Dassault Aviation will have the responsibility to develop the safe flight and landing system, mission communication, the air central maintenance system, and the ground and mobile central maintenance systems.

Leonardo, on the other hand, will develop the wing, along with the airborne electrical and environmental control system, the airborne mission system, and the airborne armament system.

The final assembly will be done in Manching, Germany, as announced by Airbus in 2020, Defense News reported.

The design of the Eurodrone is going to provide it with multi-mission capabilities for conducting several homeland operations such as intelligence, surveillance, target acquisition, and reconnaissance (ISTAR) and combat mission, as claimed by Airbus.

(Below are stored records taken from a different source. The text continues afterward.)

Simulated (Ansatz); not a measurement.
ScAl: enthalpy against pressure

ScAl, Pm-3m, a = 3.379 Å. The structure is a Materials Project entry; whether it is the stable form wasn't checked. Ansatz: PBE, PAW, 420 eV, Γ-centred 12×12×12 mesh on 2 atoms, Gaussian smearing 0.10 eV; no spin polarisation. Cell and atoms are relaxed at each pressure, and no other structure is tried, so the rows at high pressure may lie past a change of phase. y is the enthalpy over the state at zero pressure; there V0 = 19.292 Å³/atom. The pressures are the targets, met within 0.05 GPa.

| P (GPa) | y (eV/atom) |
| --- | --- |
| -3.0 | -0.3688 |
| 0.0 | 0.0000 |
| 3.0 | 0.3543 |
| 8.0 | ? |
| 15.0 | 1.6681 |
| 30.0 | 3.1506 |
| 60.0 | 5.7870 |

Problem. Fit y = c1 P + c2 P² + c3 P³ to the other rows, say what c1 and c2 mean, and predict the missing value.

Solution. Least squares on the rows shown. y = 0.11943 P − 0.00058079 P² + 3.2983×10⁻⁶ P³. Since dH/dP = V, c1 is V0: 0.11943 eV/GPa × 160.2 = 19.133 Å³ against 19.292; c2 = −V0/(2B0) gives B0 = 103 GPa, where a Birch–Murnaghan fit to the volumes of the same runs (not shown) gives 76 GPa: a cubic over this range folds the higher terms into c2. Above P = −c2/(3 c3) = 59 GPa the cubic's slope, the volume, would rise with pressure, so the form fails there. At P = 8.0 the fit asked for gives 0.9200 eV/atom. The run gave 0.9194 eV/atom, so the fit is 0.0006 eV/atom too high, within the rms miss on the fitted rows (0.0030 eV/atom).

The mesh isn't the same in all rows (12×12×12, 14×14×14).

Eurodrone Contract To Be Signed Soon

In her speech at Airbus’s annual Trade Media Briefing on November 30, Daniela Lohwasser, chief Eurodrone engineer for Airbus Defence and Space, said the deal could be signed in the “next couple of months”, as soon as all the four partner nations have concluded their review processes.

We have the green light from Germany, from Italy and from France, and we are in the waiting phase, basically every day now, on Spain”, Lohwasser said.  “Once Madrid is officially on board, it will take maybe a couple of months more until we will be ready to finally go for the full contract signatures,” she added.

Airbus previously believed that the contract would be signed in early 2021. Once the contract is fully signed, the industry partners are going to face an extremely tight schedule with the preliminary design review in the next 18 months, the first flight by the next five years, and the delivery of the first aircraft by the year 2029.

Eurodrone Looks to Development and Production Contract
Eurodrone

However, the signing of this contract is not the only big step in the way, Airbus is yet to decide which engine is going to power the Eurodrone and is in process of evaluating the proposals from two vendors for building 120 propulsion systems.

We are working on the finalization of the last offers. … The plan is that right after contract signature, we will announce the engine bidder, but not before,” Lohwasser said.

According to Lohwasser, the Eurodrone will be powered by two engines as she noted that while a twin-engine configuration increases the up-front costs, there will be less maintenance required in the upcoming years, thus reducing lifecycle costs.  “We are seeing more and more unmanned vehicles with twin engines…I would say this is going to become the new market normal,” she said.

The Eurodrone program is going to open up over 7,000 jobs across its partner nations. In Spain and Germany, Airbus has announced plans of employing more than 1,000 new personnel specifically for the Eurodrone project.

While the partner nations for this program at present are Germany, Spain, France, and Italy, Airbus believes that more countries will join once the formal contract is signed. The four nations have ordered 20 systems including two ground stations and three aircraft which ensures uninterrupted operation with one drone in the air, one in maintenance, and one ready for takeoff at all times.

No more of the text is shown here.